Article courtesy of Yad Vashem website
In November 1939, Chiune-Sempo Sugihara, a Japanese career diplomat, was sent to Kovno (Kaunas), then the capital of Lithuania, to serve as Japan’s Consul. As part of his job, he was to monitor the maneuvers of the German Army across the border, so that Japanese headquarters would know in advance of the anticipated German attack on the Soviet Union.
When Lithuania was annexed to the Soviet Union in the summer of 1940, all foreign diplomats were asked to leave Kovno by the end of August. As he was packing his belongings, Sugihara was informed that a Jewish delegation was waiting in front of his consulate, asking to see him. The delegation was headed by Zerach Warhaftig – a Jewish refugee who was to become years later a minister in the government of the State of Israel. Sugihara agreed to meet with the delegation for a brief conversation. The Jewish delegation had come with a desperate request.
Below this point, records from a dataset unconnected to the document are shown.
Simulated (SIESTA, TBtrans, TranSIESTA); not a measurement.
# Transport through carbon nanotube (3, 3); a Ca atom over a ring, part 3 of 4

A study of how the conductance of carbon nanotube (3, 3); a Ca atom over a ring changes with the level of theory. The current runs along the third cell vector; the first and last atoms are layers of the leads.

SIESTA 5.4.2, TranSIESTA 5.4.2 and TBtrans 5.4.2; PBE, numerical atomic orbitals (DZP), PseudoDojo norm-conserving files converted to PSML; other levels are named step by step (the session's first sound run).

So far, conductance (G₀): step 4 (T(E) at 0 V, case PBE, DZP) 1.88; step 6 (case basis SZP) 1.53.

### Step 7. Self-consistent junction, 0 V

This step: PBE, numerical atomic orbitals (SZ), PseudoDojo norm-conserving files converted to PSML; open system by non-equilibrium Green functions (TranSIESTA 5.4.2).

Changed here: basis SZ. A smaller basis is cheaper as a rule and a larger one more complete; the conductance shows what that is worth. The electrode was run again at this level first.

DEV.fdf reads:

The Jewish refugees in Lithuania were in dire straits, watching as the gates to the world were closed to them. It had become practically impossible to obtain immigration visas to anywhere in the world. In their desperate search for countries that would permit them to enter, they had found out that Curacao – a Dutch colony – required no entry visas. This would enable them to leave Lithuania, but since the war had blocked all travel possibilities westwards, the delegation had come to the Japanese Consul with the request to issue transit visas. With these transit visas they would be able to obtain permission to cross the Soviet Union.
The Japanese consul asked for time to obtain authorization from his superiors to grant the visas. Nothing indicated that the Japanese Foreign Ministry would agree to this unusual request. However, Sugihara was very troubled by the refugees’ plight and therefore began issuing visas at his own initiative and without having obtained his ministry’s support. Nine days later the response from Tokyo arrived. The proposal was rejected, and authorization to grant transit visas was denied. Sugihara decided to continue with the distribution of the visas anyhow. His wife later described how the predicament of the desperate Jewish refugees had impacted her husband. After the meeting with the delegation he was troubled and contemplative until he decided to go ahead and disobey his orders. Within a brief span of time before the consulate was closed down and Sugihara had to leave Kaunas, he provided approximately 3,500 transit visas. Thanks to Sugihara they were able to leave Europe and the murder that was to begin a year later. Among the recipients of visas were many rabbis and Talmudic students. Their narrow escape enabled them to re-establish the Jewish traditional schools elsewhere.
With a near deadline for leaving the country and a small staff, Sugihara stamped some of the passports himself. It is said that he was stamping passports even at the railway station, as he was leaving Lithuania. He also enlisted the help of some of the Jews to stamp the passports. With no knowledge of Japanese, some of the stamps were put in upside down. While all this was going on, Sugihara was receiving dispatches from Tokyo warning him against issuing visas without due process.
From Kaunas Sugihara was sent to open a consulate in Koenigsberg (today Kaliningrad) and then to Bucharest. Upon his return to his country in 1946 Sugihara was dismissed from the Japanese Foreign Service. His understanding was that this was a consequence of his insubordination as consul in Kaunas. From then on he had to make a living doing odd jobs.
The visas granted by Sugihara saved the Jews from the hands of the Nazis, who invaded Lithuania in June 1941.
In 1984 Yad Vashem recognized Chiune-Sempo Sugihara as Righteous Among the Nations.
Two years later he died in Japan. Today he is considered a hero in Japan.